It’s been some years since I’ve read The Leopard, but I’ve read it a few times and it lives in my mind as a perfect thing, glowing and stately — it’s an incomparable experience of communing with a great and generous intellect. Like Cao’s The Story of the Stone, The Leopard concerns an aristocratic family trembling on the brink of change, and like The Story of the Stone, it was published only posthumously. Although both authors died unrecognized, their books became probably the most popular and beloved books of their respective countries.
This just happened to be the one of Green’s novels that floated to the Favorite position in my mind today, but they rotate. Really, in my opinion, these peerlessly eccentric, comparatively short marvels, which are so bafflingly different from each other as well as from everything else, should be considered parts of a whole. Loving is the most visual of them, but each has its own extraordinary qualities.
Virtuosic linked stories, all but one set in Rumania, Austria, or Germany before WWII, whose charming, maddening, light-minded narrator has no particular need to notice that murderous thugs are rising up and closing ranks right in front of his nose. The book is an exceptionally vivid evocation of prewar Central Europe, and it’s also terrifyingly funny in its examination of specious reasoning, casual complicity, and the obtuseness that’s the hallmark of privilege.
Stripped to the bone, as sharp and lucent and alarming as a piece of broken crystal. An Englishwoman who has always depended on men to stay alive is older now and discarded. She has returned to Paris, which is as close as home to her as a place has been, but she no longer retains her one reliable resource, beauty. The intensity of her alienated helplessness renders with spectral clarity her memories and her precarious daily life in the city that no longer wishes to make room for her.
My favorite Dickens. Raucous, caustic, tender and furious, uncontainably abundant. It careens around between every imaginable social class and institution of its contemporary London, including the Office of Circumlocution, which ensures that nothing whatsoever can possibly be done to benefit anyone in dire need. All too recognizable.

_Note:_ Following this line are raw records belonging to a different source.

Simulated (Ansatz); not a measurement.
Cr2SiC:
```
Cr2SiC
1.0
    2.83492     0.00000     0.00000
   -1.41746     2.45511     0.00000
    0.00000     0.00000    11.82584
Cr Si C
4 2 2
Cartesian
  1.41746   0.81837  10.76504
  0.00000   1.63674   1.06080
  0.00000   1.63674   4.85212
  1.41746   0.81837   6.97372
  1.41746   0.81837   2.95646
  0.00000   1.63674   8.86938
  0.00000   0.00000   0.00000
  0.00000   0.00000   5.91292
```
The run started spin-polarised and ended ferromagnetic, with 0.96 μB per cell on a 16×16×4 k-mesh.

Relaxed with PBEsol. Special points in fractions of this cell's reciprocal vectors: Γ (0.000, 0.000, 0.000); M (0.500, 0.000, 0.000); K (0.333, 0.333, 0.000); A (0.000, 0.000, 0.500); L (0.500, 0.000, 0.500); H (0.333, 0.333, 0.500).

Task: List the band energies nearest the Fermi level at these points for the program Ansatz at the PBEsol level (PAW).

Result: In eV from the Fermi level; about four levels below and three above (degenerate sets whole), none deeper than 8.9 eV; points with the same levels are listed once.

How is it possible that Franz Stangl, a kindly, unassuming, mild-mannered family man and policeman from the small Austrian city of Linz became the commandant of the Nazi death camp Treblinka, where he wore white riding breaches to oversee mass murders of Jews? Gitta Sereny conducts her months of interviews of him in prison — as well as interviews with his wife and acquaintances — with her customary decorum, intelligence, and respect. One of her many outstanding strengths as a journalist is that she is entirely committed to understanding her subjects rather than demonstrating that she and her readers are unassailably superior.